I should be contented...

Sitting in front of a spectacular view of Jerusalem, Nov. 2006


The turkey has been smoking on our balcony for 15 hours. The smoke winds up in the air currents and creates shadows in the sunlight coming up over Mt. Rainier. The steam from the pan on the stove cooking the giblets mimicks the shadow outside the window, and creates interesting shapes that grab my attention. Just as I appreciate the random artwork, they disappear forever.

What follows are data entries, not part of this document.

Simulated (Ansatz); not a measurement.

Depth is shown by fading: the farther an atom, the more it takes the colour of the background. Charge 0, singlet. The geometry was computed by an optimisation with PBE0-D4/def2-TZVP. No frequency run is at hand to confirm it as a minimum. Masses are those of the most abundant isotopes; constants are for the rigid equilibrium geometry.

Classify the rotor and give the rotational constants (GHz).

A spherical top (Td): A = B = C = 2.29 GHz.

The fire crackles in the fireplace, lending to a cheerful, holiday atmosphere in the kitchen. The smell of coffee, sage and sticky, sweet cranberry sauce adds to the morning, as well. It is a crisp 29 degrees outside, with a thin layer of frost making everything look magical. Out of the corner of my eye, I get treated to the view of a flock of geese flying straight towards my kitchen window and up over the roof on their way to somewhere important. Awake at 5:30 am is unusual for me, but I guess I have a lot on my mind.



Last year, and the year prior, I was packed and ready to depart. Thoughts of Israel fill my thoughts and heart, as I am here. In my kitchen... with food that will be a delight to my familly, but really doesn't do a damn thing for me.



What I wouldn't give to be winging my way across the globe, setting my feet upon sacred soil. Hearing, seeing and touching my beloved once again. To be renewing the vow and breathing the air. To feel the sun warming my cold bones and the emotion filling my soul for another year.
I should be contented. I have everything I need, yet my heart aches.



Forgive me, O Lord, my Master, for my selfishness. Help me to be content just where you have placed me this day, and every day. Let me hold my memories close. Help me to treasure the memories that will be made this day, as much as the memories of where you have put your eyes and heart forever. Amen.